[Types-sig] "Mobius2" -- high performance Python-extensible Python parser

Jeff Epler jepler@inetnebr.com
Tue, 17 Apr 2001 07:22:31 -0500


On Mon, Apr 16, 2001 at 07:58:39PM -0700, Michel Pelletier wrote:
> mycodegen generates the actual bytecode.  I'm not sure how to get this
> thing to say 'instanciate one of these things defined in a python module'.

Michael,

The organization of the demos is somewhat rough, as you can see.  The
basic organization is to associate one "my*" file with one step of the
compilation process.

The process looks like this:

source code -> (tokenization, parsing) -> AST
	This step is modified by using a different Grammar file
AST -> Nodes
	This step is modified by adding new nodes to 'mynodes.py'
	*and* visiting new AST subtrees in 'myxform.py'
Nodes -> Bytecode
	This step is modified by handling new nodes in 'mycodegen.py'

The AST -> Nodes -> Bytecode steps are preexisting in Python 2.0's
Tools/compiler, though I may have chosen a clumsy way to extend them.
(In particular, things are fragile, because you must magically make your
new Grammar have the same symbol numbers as the builtin grammar for all
nonterminals which exist in both, and then get the 'addsym' statements in
'mynodes' in the right order.  I'm trying to cook up a good way to address
this in the future)

Anyhow, as to how to add code to some special spots in your new grammar ...

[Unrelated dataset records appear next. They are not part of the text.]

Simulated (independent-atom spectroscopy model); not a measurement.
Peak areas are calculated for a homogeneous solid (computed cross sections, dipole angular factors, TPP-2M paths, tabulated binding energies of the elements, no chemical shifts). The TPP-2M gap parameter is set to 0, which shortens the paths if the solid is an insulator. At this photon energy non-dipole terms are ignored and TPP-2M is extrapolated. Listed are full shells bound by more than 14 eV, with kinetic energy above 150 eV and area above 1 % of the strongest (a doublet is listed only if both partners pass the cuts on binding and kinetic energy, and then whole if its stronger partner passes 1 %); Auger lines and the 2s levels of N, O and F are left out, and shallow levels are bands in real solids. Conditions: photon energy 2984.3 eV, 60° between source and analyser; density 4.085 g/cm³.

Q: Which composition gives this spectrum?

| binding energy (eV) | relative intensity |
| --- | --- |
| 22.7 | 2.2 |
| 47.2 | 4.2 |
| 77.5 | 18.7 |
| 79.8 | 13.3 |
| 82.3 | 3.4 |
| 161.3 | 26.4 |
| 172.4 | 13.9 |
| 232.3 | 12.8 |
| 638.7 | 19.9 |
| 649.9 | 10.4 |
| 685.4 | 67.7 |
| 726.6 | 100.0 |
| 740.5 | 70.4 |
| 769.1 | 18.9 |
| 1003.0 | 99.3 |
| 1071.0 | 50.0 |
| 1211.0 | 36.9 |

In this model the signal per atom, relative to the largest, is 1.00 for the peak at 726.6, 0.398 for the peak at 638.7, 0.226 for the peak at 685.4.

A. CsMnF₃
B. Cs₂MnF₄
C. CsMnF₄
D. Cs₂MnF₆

Take a look at demo/html2/compile_template.py (originally snatched from
Quixote).  At each file_input (the top node in a module), it adds the
equivalent of 'from IO_MODULE import IO_CLASS', and at the top of each
function it instantiates an IO_CLASS.

html2 adds some nodes for the desired code within the transformer, and then
lets the code generation module generate the associated code.

Jeff
jepler@inetnebr.com

    def file_input(self, nodelist):
        # Add a "from IO_MODULE import IO_CLASS" statement to the
        # beginning of the module.
        doc = self.get_docstring(nodelist, symbol.file_input)
        imp = Node('from', IO_MODULE, [(IO_CLASS, None)])

        # Add an IO_INSTANCE binding for module level expressions (like
        # doc strings).  This instance will not be returned.
        klass = Node('name', IO_CLASS)
        instance = Node('call_func', klass, [])
        assign_name = Node('ass_name', IO_INSTANCE, OP_ASSIGN)
        assign = Node('assign', [assign_name], instance)

        stmts = [ imp, assign ]

        for node in nodelist:
            if node[0] != token.ENDMARKER and node[0] != token.NEWLINE:
                self.com_append_stmt(stmts, node)

        return Node('module', doc, Node('stmt', stmts))

    def funcdef(self, nodelist):
	# ...
	# create an instance, assign to IO_INSTANCE
        klass = Node('name', IO_CLASS)
        instance = Node('call_func', klass, [])
        assign_name = Node('ass_name', IO_INSTANCE, OP_ASSIGN)
        assign = Node('assign', [assign_name], instance)